Non-GAAP net interest expense is expected to be approximately $5.6 million and our non-GAAP tax rate could be approximately 26%. Given these assumptions, first quarter non-GAAP net earnings could range from $50.7 million to $63.8 million or $0.93 to $1.17 per share.
In the first quarter, amortization of intangible assets is expected to be approximately $12 million. Integration-related costs are expected to be $2.9 million, and GAAP net interest expenses roughly be approximately $6.6 million.
GAAP net income expected to range from $39.2 million to $52.5 million or $0.72 to $0.96 per share or approximately 55 million shares outstanding. This concludes the prepared remarks and we’ll now open the call for questions..
Thank you, sir. [Operator Instructions] Our first question will come from the line of Dick Ryan with Dougherty. Please go ahead. .
Great. Thank you. Congratulations on a great quarter guys.
Hey, Jerry, can you give us a sense of Q1 expectations on the semi and the non-semi side? What are you expecting? And maybe just a little further out, non-semi expectations, is there any visibility, better visibility you get on that side of the business versus semi, so that if you are looking full year if semi is maybe a little biased first half over second half? How do you think non-semi comparison?.

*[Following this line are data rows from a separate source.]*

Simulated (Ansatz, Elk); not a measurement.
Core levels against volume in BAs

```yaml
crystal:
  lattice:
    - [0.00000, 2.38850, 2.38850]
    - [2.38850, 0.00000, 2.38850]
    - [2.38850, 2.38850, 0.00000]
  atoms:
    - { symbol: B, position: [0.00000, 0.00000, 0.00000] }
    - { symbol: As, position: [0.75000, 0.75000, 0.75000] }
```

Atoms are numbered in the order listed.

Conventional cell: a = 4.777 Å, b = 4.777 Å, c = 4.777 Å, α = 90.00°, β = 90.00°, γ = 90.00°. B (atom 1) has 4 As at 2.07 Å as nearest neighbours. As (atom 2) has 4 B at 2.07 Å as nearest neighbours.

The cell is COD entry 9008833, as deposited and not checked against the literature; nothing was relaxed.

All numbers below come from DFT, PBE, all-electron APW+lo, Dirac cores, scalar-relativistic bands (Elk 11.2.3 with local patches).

Okay, that’s a multiple. .
Yes..
Anyway, first of all, I think the semiconductor business is still strong and if you look at our guidance, it shows that we continue to see good faith in that business.
And one of the things I look at beyond all the pundits is really what the projections are for wafer fab equipment spending and I see this year could – 2016 finished off maybe 3 – 33.5, 2017, 35 perhaps on the 4.5% increase, 2018, again, projected maybe 4% increase.
There is a prospect of the 20 fabs in China going up between now and 2020 and their total of 62 fabs, 55 volume and 7 pilot fabs going up between now and 2020 and mix of foundry, memory and LED, MEMS and logic.
So, and again, our strengthening of what looks like DRAM spending, and for us with a lot of our strength of our Korean OEMs, now that are involved in supporting DRAM spending in Korea, that also looks pretty good for us. Our customers have tested our capacity to make sure that we are well positioned going forward.
So I am not really concerned about the second half of the year, I know some people have said, maybe it might drop a bit, but we’ll see. I’ve been in this business long time so I can put on the gas on the brake and right now I've got more on the gas than the brake. We are proud of our non-semi business.
We are now essentially a 50-50 business and so if anybody has some concern for the semi side then MKS is a nice place to be, because of the balance that we have in our business. And non-semi is more of a methodical business than it is in semi.
It’s a much a different market life and health science, our research, industrial and with the acquisition of Newport, it gives us so many more additional opportunities.
So I think it’s a steady business and we looked at, we’ve talked during our different presentations that the average growth rate for MKS for the next five years, if you look at all the markets combined will be about 6% or so. Some higher than others.
But there we’ve always found as non-semi business to be pretty methodic, it can be a bit lumpy when people come in for big buys in LED or big buys on solar, you see some of these things that go up and down.
But we expect it to continue to be pretty strong and with the introduction of Newport, it just gives us more confidence that this is a steady state of business and we are spending more time with industrial like customers. We’ve got a focused group that’s selling just into the adjustor side now, which is different for MKS.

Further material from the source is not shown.